Thursday, February 16, 2012

It Won't Be "Welcome Home" For All Legislators; Primary Campaign Already Heating Up. Plus: VP Biden Here Today & Heinrich Leads Another Senate Poll 

  • The 30 day NM legislative session ended at noon Thursday. Among the last minute items to win approval was $30 million to rebuild ABQ's Paseo Del Norte intersection at I-25. The Guv's "social promotion" bill dealing with third grade students died.

  • Here's the AP wrap on legislative session 2012:

    Lawmakers adjourned Thursday in an election-year session dominated by a clash of political wills between Republican Gov. Susana Martinez and Democrats controlling the Legislature. Key parts of the first-term governor's legislative agenda died upon adjournment, including educational initiatives and a proposal to stop New Mexico from issuing driver's licenses to illegal immigrants.
  • How did the major legislation fare at the session. Here is the scorecard.
Here's what some of the 112 legislators getting ready to leave Santa Fe today have to look forward to when they arrive home--or not.

This flyer (click to enlarge) is from Nicole Castellano who is challenging veteran Dem State Senator Phil Griego, 62, in the June primary. Sparks flew early in this race as Griego supporters pointed out that until a couple of years ago Castellano's husband Jim was a registered Republican. He is now a Dem who works for the state Public Regulation Commission. They are implying that Nicole will be too conservative for the sprawling six county northern district and perhaps too friendly with Republican Guv Susana.

But she fires back with the accusation that Phil's campaign coffers are laden with special interest cash that make him a poor representative for the many low-income Dem households in the district. Voters can judge for themselves by taking a look at Griego's finance reports.

We wont know for certain how many incumbent Dems and R's draw primary challengers until filing day March 20. That gives all the solons who are preparing for a noon adjournment of their day session today plenty of time to think about it.

As for the attack on Griego for receiving special interest money, do you find that very powerful? Voters eyes tend to glaze over when they hear about is as such money goes to both sides--from either business or labor. Castellano is going to have to have a sharper instrument if she is to break Griego's skin--not just give him a puncture wound.

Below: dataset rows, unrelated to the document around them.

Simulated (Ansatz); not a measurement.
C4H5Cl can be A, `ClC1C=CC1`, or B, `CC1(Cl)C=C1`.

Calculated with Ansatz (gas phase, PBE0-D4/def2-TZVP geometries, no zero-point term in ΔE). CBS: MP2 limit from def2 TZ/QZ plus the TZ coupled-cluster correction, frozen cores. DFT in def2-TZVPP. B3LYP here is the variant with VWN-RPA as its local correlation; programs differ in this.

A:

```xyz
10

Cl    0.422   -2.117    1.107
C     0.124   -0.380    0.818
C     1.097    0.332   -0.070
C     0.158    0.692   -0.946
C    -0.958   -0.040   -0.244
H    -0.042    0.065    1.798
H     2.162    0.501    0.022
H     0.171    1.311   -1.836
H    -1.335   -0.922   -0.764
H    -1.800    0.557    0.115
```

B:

It looks like another very lean legislative session for Governor Martinez with few if any of her major legislative initiatives getting through the Dem-dominated Legislature and to her desk. But as lawmakers prepped for a noon adjournment of the 30 day session today, Susana received a consolation prize--a Rasmussen robocall poll that gives her a robust 66% approval rating.

That's got to give her a warm feeling even if the poll proves to be an outlier and has her a bit high. Her problem has been translating her popularity into legislative progress. Maybe after all the talk about her being on the 2012 GOP ticket as VP dies down, she will see things through a different light and in her 2013 session put her popularity to work.

The state GOP--as it should--jumped all over the Rasmussen survey and came with this from their spin room:

New Mexicans are standing with Governor Martinez as she fights to turn New Mexico around through education reforms, tax reforms to create more jobs, and rooting out corruption. And, yes, the strategy of Democrats to attack the Governor for standing strong on fighting to repeal the law that gives driver's licenses to illegal immigrants has been a complete failure. In fact, Governor Martinez earns a 58% approval rating among Hispanic voters...

That driver's license measure is dead and buried for a third legislative session in a row, the prime example of how a Guv's personal popularity does not always carry the day in the halls of the Roundhouse.


Speaking of VP, the real deal will be in town today. Vice-President Joe Biden will conduct what Dems call a "grassroots event" in the ABQ Nob Hill area and then head for a fund-raiser in the North Valley for the Obama campaign.

Obama recently took a Western swing and visited Colorado, Arizona and Nevada, but he did not put wheels down in New Mexico. That got the Alligators wondering if the Obama campaign was feeling secure about their chances here.

On Capitol Hill in Washington where I am reporting to you from this week, Dem Congressman Martin Heinrich says he was glad to hear about the Biden visit and said he is urging the White House to come to the state as often as possible. He says he feels comfortable with the president's chances here but victory can't be taken for granted.


That Rasmussen poll was another round of pretty good news for Heinrich. In a hypothetical US Senate match-up with Republican Heather Wilson he beats her 45% to 43%. The poll is within the margin of error so the race could be called a tie, except for a fact that has to be disturbing to the GOP. In three public polls Wilson has been behind Heinrich in every one, even if only by a point. But ahead is ahead.

(By the way, this poll was done among "likely" voters not "registered" voters. The R's attacked an earlier poll that was done among only registered voters, saying Heather would do better with likely voters. It didn't turn out that way in Rasmussen. You can't say the poll has it wrong for Heather and Heinrich but is right when it says Susana's popularity is soaring.)

Again, this is why this race is "lean Dem" in the early going. Wilson's negatives are keeping her from surging. Rasmussen says 46% of those polled view her unfavorably, dangerously close to half the electorate. On the other hand, Heinrich is known perhaps by half the number of voters Wilson is, so he can't assume anything going forward.

If we are in for a close Senate race between those two (lets not count out Dem Hector Balderas yet) you can understand why Heinrich wants Obama to make a number of visits here. How the president finishes in New Mexico could very well determine if the Dems keep the seat in their column.


He earned fame (or infamy) in the state's political community as Big Bill's communications director, but former ABQ Tribune reporter Gilbert Gallegos fell on hard times when the Guv left office. The morning fish wrapper even front-paged the former $100,000 plus a year state employee's struggle to get unemployment insurance. But now he's back to work--at least for a while. Gallegos has signed up for communications chores with ABQ Dem congressional candidate Michelle Lujan Grisham. With Gallegos now in the house and candidates Eric Griego and Marty Chavez already armed to the teeth, look for that three way primary to start taking off in directions unknown---and soon....

We'll come back at you with some wrap up of the Legislative session as soon as the dust clears and also have reports in the coming days on our DC trip and what we learned for you.